May 7, 2016 | announcement

Issue 33 — May 2016

Hello!

It’s been a busy month at Fireside. We took story submissions all last month, and got a record number, closing in on 2,000 while I am writing this a few days before this issue comes out. We’re sifting through those stories with guest editor Daniel José Older and will have a whole new crop of stories for the second half of Year 4.

June is going to be a skip month, for two reasons. One, we need a little time to regroup. And two, this will finally allow the Fireside Year to line up with the calendar year, so Year 5 will start in January. (Patreon backers will not be charged in June.)

But you’re here for stories! And this month we have five fantastic ones for you.

We open with Caroline Yoachim’s third story in Fireside, a nanobot piece called An Army of Bees. It’s a gut-wrencher. Next is a gorgeous little cyberpunk story, Minerva Zimmerman’s Sparrow. R.L. Thull follows with The Forever Girl, about a little girl who never grows up, and her mother who does. Our fourth story is Mari Ness’ The Middle Child’s Practical Guide to Surviving a Fairy Tale, which is funny, smart, and exactly as advertised. It’s got another Galen Dara illustration. And we close with If X is a Real Number by Sofie Bird, aboard a starship that is in a lot of trouble.

Thank you for reading, and for your support.

© 2016 Brian J. White

About the author

Brian J. White

Brian started Fireside Fiction Company in 2012 as an experiment in crowdfunding and paying speculative fiction writers well above the accepted professional rate at the time. It worked! Thanks, have a great day!

Brian has been informed he has to write more in his bio. Fine! Brian took that experiment through five Kickstarters (and did not die!) and into a subscription model. During his tenure, Fireside published 150 stories, five novels, and one novella, and also published the first #BlackSpecFic report, which examined the massive under-representation of Black short-story writers in the field, prompting conversation, reflection, and change in the speculative fiction community. It remains one of the most important things he has worked on in his adult life. Brian was a 2017 World Fantasy Award finalist in the Special Award, Non-Professional category for Fireside, and Fireside has been nominated for multiple Hugo Awards.
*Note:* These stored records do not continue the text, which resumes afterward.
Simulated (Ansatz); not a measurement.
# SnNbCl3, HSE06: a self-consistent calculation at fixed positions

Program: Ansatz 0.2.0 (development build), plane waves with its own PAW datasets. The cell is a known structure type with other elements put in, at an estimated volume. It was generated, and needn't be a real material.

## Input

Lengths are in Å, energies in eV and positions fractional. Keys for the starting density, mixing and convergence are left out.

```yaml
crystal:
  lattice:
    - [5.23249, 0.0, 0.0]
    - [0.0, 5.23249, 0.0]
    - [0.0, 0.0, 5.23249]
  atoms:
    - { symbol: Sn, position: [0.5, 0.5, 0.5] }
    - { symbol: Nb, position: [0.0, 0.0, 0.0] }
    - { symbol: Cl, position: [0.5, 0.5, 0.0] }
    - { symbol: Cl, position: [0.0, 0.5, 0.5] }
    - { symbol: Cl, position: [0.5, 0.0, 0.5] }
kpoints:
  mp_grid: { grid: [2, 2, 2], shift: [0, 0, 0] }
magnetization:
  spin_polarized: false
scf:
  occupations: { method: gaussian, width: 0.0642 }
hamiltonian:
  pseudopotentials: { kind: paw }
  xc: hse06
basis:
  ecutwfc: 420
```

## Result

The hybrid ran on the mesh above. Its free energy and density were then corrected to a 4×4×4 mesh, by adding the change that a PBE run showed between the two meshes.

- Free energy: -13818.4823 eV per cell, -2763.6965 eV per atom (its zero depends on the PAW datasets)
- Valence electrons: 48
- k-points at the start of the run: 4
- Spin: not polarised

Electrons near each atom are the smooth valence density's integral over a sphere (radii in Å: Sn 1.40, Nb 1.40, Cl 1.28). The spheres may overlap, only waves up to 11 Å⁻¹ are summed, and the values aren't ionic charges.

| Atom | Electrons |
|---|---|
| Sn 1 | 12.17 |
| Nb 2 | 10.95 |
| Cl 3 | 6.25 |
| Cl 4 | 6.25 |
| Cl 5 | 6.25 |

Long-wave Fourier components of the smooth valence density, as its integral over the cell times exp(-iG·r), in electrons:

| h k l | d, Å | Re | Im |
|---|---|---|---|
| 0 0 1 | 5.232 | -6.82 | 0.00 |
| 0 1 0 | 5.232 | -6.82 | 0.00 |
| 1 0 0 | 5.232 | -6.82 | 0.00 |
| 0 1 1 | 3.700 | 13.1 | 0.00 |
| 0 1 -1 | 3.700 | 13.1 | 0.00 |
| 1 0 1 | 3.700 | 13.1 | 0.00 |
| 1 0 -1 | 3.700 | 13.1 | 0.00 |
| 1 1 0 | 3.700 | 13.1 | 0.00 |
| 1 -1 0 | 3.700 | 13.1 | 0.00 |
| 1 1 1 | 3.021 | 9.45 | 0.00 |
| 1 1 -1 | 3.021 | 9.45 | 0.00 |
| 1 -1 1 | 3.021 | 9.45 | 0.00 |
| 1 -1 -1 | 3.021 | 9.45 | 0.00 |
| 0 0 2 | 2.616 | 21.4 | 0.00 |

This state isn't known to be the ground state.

Facing the burnout that is all too common among people who work at small presses, Brian stepped down as editor and publisher in 2017 to regroup and recharge mentally. He returned as interim editorial director in 2020 and resumed full ownership of the company in June 2021 with a great team you can read about below.

In the wider world, Brian is a former journalist who worked as an editor at The Courier-Journal in Louisville from 2006–2010 and at the Boston Globe from 2010–2018, where he was part of the staff that won the 2014 Pulitzer Prize for Breaking News Reporting in 2014 for the newspaper’s coverage of the Boston Marathon bombing in 2014. He still lives around Boston, where he works as an editor for a private company and takes photographs, paints miniatures, and spends time with his amazing wife and various cats.